Cochran v. State
In Cochran v. State, 586 P.2d 175 (Alaska 1978) Cochran was convicted of one count of forgery and one count of uttering a check with insufficient funds.
The trial court sentenced Cochran to a term of six years with three years suspended for the forgery count.
The court imposed a consecutive five-year suspended imposition of sentence for the count of uttering a check with insufficient funds. (See Cochran, 586 P.2d at 175.)
The supreme court held that the trial court's order suspending imposition of sentence could not be imposed consecutively but began when the trial court sentenced Cochran:
The period of suspension and probationary term had to begin when the court's order was entered. Having elected not to impose a sentence at that time, on the one count, the court necessarily suspended the imposition thereof as of that date. (Id. at 176.)
The supreme court concluded that the proper interpretation of the trial judge's sentence was that Cochran's suspended imposition of sentence on the charge of uttering a check with insufficient funds began from his sentencing and would end five years after he had served his six-year term of imprisonment on the forgery conviction. (d. at 176-77.)
In Cochran, the court did order the defendant's sentence to be modified. The court pointed out that the maximum term for uttering a check with insufficient funds was ten years of imprisonment. Under AS 12.55.085(a), a court is authorized to suspend the imposition of sentence for a period of time that does not exceed the maximum term of sentence that may be imposed for the offense.
The supreme court therefore concluded that Cochran's sentence of an eleven-year suspended imposition of sentence was illegal, and reduced it to fit within the ten-year limit.
The judge declared that the defendant would be on probation for 5 years on the forgery charge, and that the defendant's SIS probation "was to run consecutive to the forgery sentence." (Id. at 176.)
The problem with this sentence (as worded) is that, under Alaska law, SIS probation must begin on the day that sentence is imposed. The sentencing judge simply could not make the SIS probation consecutive to the forgery sentence, nor could the sentencing judge otherwise "cause that period of probation to begin several years in the future."

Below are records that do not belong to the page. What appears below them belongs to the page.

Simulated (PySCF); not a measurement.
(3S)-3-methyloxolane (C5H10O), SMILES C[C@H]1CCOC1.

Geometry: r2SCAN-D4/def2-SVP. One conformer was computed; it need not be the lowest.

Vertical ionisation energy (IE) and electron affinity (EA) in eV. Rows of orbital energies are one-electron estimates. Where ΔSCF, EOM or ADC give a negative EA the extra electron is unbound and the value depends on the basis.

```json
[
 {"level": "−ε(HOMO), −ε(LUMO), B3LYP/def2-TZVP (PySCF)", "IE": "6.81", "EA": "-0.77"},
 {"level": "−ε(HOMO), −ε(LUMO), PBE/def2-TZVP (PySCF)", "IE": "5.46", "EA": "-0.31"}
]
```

Nevertheless, the supreme court concluded (from the judge's contemporaneous sentencing remarks) that the judge's unambiguous intention was to place the defendant on probation for eleven years following the defendant's release from prison. To implement the sentencing judge's intention (as nearly as possible), the supreme court ignored the fact that the judge had described Cochran's SIS probation as lasting 5 years; instead, the supreme court declared that the judge's sentencing remarks would be construed as imposing an SIS probation of 10 years (the maximum term of probation allowed for Cochran's offense).
Cochran's sentence had to be construed in this fashion, the supreme court declared, because this construction of the sentence was the way to most nearly achieve the sentencing judge's intent.